Thursday, February 18, 2010

Advice on writing well

With a h/t to Texas in Africa and an apology for not posting because I'm trying to finish a paper, go read this. It's an essay by Henry Farrell on writing for political science.

Chris Blattman also has a good post about this.


  1. Check George Orwell's classic essay on how to write essays ("Politics and the English Language)." It does not get better than this...

  2. Alma beat me to it. The Orwell essay is tremendous.

  3. Orwell is HERE for those too lazy to cut and paste.

  4. Hi Lil,

    I would definitely include Stephen Pressfield's "Writing Wednesdays" that he publishes on his blog.

    It's been a tremendous help for me both with technical and prose writing.

  5. Thanks Mike--took a look, it's interesting.

  6. Line 1 from the above linked Chris Blattman post:

    "Proofread! You should not have spelling or grammatical errors."

    "Uh oh," says Madhu. "Good writing shall forever elude my grasp...."

  7. Madhu--you and I are in the same boat. Just this morning, I had to send a former ambassador an apologetic email for a typo in an email address (he needed it to contact the person). So embarrassing.

  8. Lil - everyone does stuff like that. I suspect that certain people are more ready to admit errors than others. That's my excuse, anyway!

    I think such errors are a function of screen reading versus dead-tree reading. Some of us are more likely to miss mistakes when we scan the online data.

    I bet that if you printed out the email, and proof-read the printed copy, you would have caught the error. But that's bad for the environment, so people like you and me are stuck and out of luck! Unless anyone knows any excercise(s) that might help....

    I asked a friend of mine, who used to work as a reporter, for help because now that I bother to write things - not really a part of the job before - I want to improve. She said, knowing me, "just slow down Madhu. You don't have to multitask EVERYTHING!"

    Also, she suggested grammar girl dot com :)

  9. Just this morning, I had to send a former ambassador an apologetic email for a typo in an email address (he needed it to contact the person).
    In 2007, I sent an email with an SVOIP number to a staff guy at our higher HQ. I mistyped the number. He called it and it turned out that the number with to (then) LTG Odierno's office. I don't think the General answered it personally, but it was kind of a "WTF" moment.

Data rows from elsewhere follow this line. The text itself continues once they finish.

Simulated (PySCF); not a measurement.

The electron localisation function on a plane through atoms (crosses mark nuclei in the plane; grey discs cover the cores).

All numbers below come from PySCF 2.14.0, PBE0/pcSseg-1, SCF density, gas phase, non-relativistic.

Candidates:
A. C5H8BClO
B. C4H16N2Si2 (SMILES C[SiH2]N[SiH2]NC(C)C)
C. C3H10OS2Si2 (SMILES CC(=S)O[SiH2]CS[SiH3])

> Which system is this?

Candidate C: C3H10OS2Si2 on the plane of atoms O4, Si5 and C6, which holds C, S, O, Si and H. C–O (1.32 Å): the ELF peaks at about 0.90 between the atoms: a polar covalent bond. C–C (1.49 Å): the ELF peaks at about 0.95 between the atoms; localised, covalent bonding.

  10. Shmedlap that's scary. Makes me think of someone I know who was arranging a phone call for his boss with a Force Commander for a UN peacekeeping mission. He didn't have any numbers so he called the main line, asked for the FC's office and was the Force Commander's cell phone (and the FC answered of course).

    Madhu, you're right, I do better when I'm reading on paper but I only print if I need to proof something long. For important emails (like emails to a funder), I usually ask a colleague to read it before sending it.